USER SERVICE AGREEMENT
This service agreement (AGREEMENT) outlines terms and conditions for Internet service (the SERVICE) between froggernet.com or an associated organization (the PROVIDER), and the party specified in the service application (CLIENT). No Services, promised or implied, are provided to the CLIENT except those included in the terms of this AGREEMENT, in the relationship established between the two parties as a result of the acceptance of this AGREEMENT.
The AGREEMENT covers only Internet services provided by the PROVIDER; including but neither limited to or exactly dial up access, email accounts, news service, personal web page hosting, and software. Not covered under the AGREEMENT is hardware, communications lines, or any other product or service, although such may be provided to the CLIENT under the terms of a separate agreement.
The pricing for Internet service as provided by the PROVIDER is subject to change over the course of use by the CLIENT. If pricing does change, the PROVIDER will provide at least thirty (30) days notice before billing the CLIENT the new price.

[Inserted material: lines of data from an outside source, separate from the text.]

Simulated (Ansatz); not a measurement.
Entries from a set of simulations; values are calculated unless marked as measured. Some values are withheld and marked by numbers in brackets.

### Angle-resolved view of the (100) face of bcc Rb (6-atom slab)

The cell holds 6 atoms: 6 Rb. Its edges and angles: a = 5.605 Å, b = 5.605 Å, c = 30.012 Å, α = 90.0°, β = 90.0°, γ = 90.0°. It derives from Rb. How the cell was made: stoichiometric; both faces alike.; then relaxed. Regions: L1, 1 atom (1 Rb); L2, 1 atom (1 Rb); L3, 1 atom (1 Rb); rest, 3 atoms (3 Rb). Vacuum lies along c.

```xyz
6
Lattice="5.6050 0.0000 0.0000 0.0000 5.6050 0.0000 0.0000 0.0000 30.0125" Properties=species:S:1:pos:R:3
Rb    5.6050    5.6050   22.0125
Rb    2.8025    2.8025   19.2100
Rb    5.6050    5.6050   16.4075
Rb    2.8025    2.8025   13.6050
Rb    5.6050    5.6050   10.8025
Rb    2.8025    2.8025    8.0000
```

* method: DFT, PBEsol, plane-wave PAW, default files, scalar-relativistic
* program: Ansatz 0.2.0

A Billing Month is defined as the period between the date a CLIENT applies for Internet service from the PROVIDER, to the same date the following month. Payment for SERVICE is due at the start of the first month's SERVICE, and prior to the start of each subsequent month. All CLIENTs paying by credit card or direct debit will be charged for the next month of SERVICE automatically, within five (5) business days prior to the start of that month, unless the CLIENT cancels their SERVICE before that time. CLIENTs paying by other methods are subject to service termination on the date of their next month of SERVICE if payment is not received by that date.
4. PAYMENT METHOD:
The following payment methods are available for the CLIENT to pay their monthly Internet SERVICE bill: credit card (Visa, Master Card, or American Express); or direct debit withdrawal
5. SOFTWARE REQUIREMENTS:
The CLIENT agrees to use all software provided by the PROVIDER in a manner which is consistent with its intended use. The CLIENT furthermore agrees to only use the provided software on machines which meet these minimum specifications: Win 95/98/ME/2000/XP: 486DX/66 mhz or higher processor, 16 MB RAM minimum, at least 80 MB free hard drive space, VGA display (SVGA recommended), mouse or compatible pointing device, CD-ROM drive, 28.8 KB modem or better; Macintosh: PowerPC processor, 8 MB RAM (with virtual memory on), at least 30 MB free hard drive space, System 8.5 or better, Apple MRJ 2.1 or above, 28.8 KB modem or better.
6. BILLING IDENTITY:
Billing for SERVICE will be listed on all CLIENT communications and credit card statements as "STARNOVA". Direct debit withdrawals from CLIENT checking accounts will be posted from "eCheck - STARNOVA".
7. BILLING INFORMATION:
Billing information is available on line at any time at our User Account Services web page: https://asp.froggernet.com/custinfo/?who=7. All CLIENT billing information and options, including change of address, change of credit card information, current bill due, past payments, and other specific information is available to any CLIENT, with a valid user name and password. Additional billing assistance is also available by sending an email to firstname.lastname@example.org or by phone at (866)892-6165 (a toll-free call) click here for additional contact information and hours of operation.
8. FAILURE TO PAY:
If the CLIENT fails to pay for their next month of SERVICE by the due date, access to that SERVICE will be suspended on the due date. If the CLIENT further fails to pay for SERVICE within three (3) months time, their SERVICE will be terminated, and all files and services set aside for the CLIENT, including email messages, personal web pages, and the user name itself, will be deleted. Payment within that time period will result in immediate access to those services which had been suspended.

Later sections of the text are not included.